| Johnny Cash at Folsom Prison


Bestor Cram

USA, 2008


Review by Victoria Large

Posted on 24 April 2009

Source DVD screener

Categories The 2009 Independent Film Festival of Boston

Documentarian Bestor Cram’s film Johnny Cash at Folsom Prison is not the last word on tumultuous life and career of the Man in Black, and that it doesn’t try to be is ultimately to its credit. Rather than attempting to pack his film with minutiae about the iconic musician, Cram takes a single moment in history - the recording of Cash’s acclaimed At Folsom Prison live album on January 13, 1968 - and examines how it shaped the singer-songwriter in our collective imaginations, as well as shedding light on the disparate, intersecting lives of those who were present that day. Johnny Cash at Folsom Prison isn’t a biopic, but rather something more unusual and perhaps more interesting.

Cram mixes typical talking-head interviews with relevant clips of Cash performances, but he is forced to work around the fact that no video footage of the titular concert exists. I preferred when Cram chose to pair the music and interview snippets with uncluttered visual cues - images from modern day Folsom or Cash’s hometown of Dyess, Arkansas (recalling the no-fuss look of AJ Schnack’s Kurt Cobain: About a Son), or photographer Jim Marshall’s evocative images from the day of the concert - to the more ornate flourishes, such as some opening animation to set to “Folsom Prison Blues” that feels busy and precious when paired with Cash’s straighforward, solid music. (Although another animated sequence, dramatizing Cash’s performance of the Shel Silverstein-penned Death Row account “25 Minutes to Go” is fun in its own rite, it doesn’t quite match the wicked gallows humor of Cash’s vocal.) But these are small quibbles with a fine documentary.

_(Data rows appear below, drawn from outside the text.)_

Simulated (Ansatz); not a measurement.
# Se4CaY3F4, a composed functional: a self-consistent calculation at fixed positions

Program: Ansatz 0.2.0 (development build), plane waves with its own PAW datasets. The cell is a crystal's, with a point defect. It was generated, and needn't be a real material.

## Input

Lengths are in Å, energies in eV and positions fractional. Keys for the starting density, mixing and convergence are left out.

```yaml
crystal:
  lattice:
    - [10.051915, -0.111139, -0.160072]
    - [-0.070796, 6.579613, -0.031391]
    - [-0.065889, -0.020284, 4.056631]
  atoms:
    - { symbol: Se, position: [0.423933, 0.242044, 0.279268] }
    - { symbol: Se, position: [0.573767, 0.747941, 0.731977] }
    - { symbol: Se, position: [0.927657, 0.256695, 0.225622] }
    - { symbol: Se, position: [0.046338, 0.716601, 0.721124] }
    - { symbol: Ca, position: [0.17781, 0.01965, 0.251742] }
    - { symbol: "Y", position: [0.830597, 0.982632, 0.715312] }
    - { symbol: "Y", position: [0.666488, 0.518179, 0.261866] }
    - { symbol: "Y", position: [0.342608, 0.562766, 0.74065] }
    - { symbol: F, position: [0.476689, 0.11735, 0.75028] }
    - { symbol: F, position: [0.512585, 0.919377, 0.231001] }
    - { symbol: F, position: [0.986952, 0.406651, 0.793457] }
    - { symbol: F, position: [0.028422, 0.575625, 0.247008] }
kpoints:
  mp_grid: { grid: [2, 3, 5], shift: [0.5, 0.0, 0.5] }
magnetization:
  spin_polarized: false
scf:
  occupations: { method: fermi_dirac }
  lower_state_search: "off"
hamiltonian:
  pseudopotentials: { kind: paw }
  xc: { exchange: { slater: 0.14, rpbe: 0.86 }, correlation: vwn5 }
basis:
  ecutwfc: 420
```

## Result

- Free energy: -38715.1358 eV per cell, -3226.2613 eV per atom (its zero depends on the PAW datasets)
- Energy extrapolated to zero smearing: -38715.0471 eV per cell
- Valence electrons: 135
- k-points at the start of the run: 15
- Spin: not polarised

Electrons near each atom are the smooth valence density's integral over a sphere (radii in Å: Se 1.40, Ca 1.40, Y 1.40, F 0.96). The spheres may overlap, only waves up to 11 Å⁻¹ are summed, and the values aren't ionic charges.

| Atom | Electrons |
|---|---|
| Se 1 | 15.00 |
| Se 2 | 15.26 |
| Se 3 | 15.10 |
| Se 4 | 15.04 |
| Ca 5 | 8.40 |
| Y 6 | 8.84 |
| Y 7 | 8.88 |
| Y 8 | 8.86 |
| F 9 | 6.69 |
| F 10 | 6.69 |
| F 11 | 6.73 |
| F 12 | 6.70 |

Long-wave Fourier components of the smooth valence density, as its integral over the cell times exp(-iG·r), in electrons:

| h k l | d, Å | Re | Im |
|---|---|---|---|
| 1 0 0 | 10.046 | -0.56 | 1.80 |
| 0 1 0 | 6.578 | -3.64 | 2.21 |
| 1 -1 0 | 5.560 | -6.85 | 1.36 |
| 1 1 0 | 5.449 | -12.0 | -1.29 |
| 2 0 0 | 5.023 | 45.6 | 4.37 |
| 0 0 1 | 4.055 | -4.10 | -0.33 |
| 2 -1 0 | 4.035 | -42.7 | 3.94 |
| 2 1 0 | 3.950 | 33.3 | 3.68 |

Culled from the work of Cash biographer Michael Streissguth, who acted as writer and co-producer, the film admirably sidesteps the impulse to simply lionize Cash, instead depicting the singer as a flawed but deeply compassionate man who was aware of his own mythmaking machinery. Some of the strongest moments of Cram’s film allow us glimpses behind that machinery. The At Folsom Prison album famously opens with the bass-voiced singer announcing, “Hello, I’m Johnny Cash,” followed by a rapturous cheer. But the documentary includes audio of Los Angeles radio personality Hugh Cherry directing the prisoners on how to react to Cash’s entrance, explicitly advising them not to cheer until Cash has delivered his humble opening line. Another fascinating glimpse behind the curtain is the inclusion of audio of “Crescent City Blues,” the song that quite obviously provided the musical and lyrical inspiration (to phrase it charitably) for Cash’s indelible “Folsom Prison Blues.” There’s also a revealing quote from Merle Haggard, who remembers Cash telling him that Haggard, an ex-convict, had lived the life that people only thought Cash had lived.

Whether any of this is news to you or not, the revelations in Cram’s film don’t diminish Cash, they simply draw a complicated man into sharper focus. Cash’s rebel spirit, his sympathy for the downtrodden, and his charisma as a performer are all so prominently on display that you can’t help but finish the film with the urge to turn up his galloping music, preferably as it streams from some tired FM radio as you cruise down Route 66. The film gives us the larger than life Cash, but it also enriches our understanding of him as a man. (There is something quietly moving about hearing so many of the interviewees refer to him as simply “John.”)

In addition to offering a nuanced portrait of Cash, the film contextualizes his album by offering a glimpse of life at Folsom prison as filtered through the experiences of a variety of individuals, including Folsom Prison guard Jim Brown and Millard Dedmon, a former inmate who calls Folsom the “worst place I’ve ever been in my life.” Emerging as the film’s most compelling and ultimately most chilling thread is the story of Glen Sherley, the Folsom inmate who wrote the song “Greystone Chapel,” which Cash performed at his famous concert (to Sherley’s joyful surprise). Cash took a great interest in Sherley after the concert and ultimately lobbied successfully for his release from prison, only to witness him languish on the outside after some initial success as a performer. (Musician Marty Stuart’s assessment that the cutthroat music industry is a less-than-ideal setting for a man fresh out of prison is difficult to argue with.) Cash’s Folsom Prison setlist, packed with songs about hard times behind bars, including the short, tough-to-shake story-song “The Wall,” finds its haunting counterpart in the stories of the men who he performed for on that day in 1968, and like the album itself, Cram’s film pushes its audience to consider and reconsider the way that our society deals with the convicted and the condemned.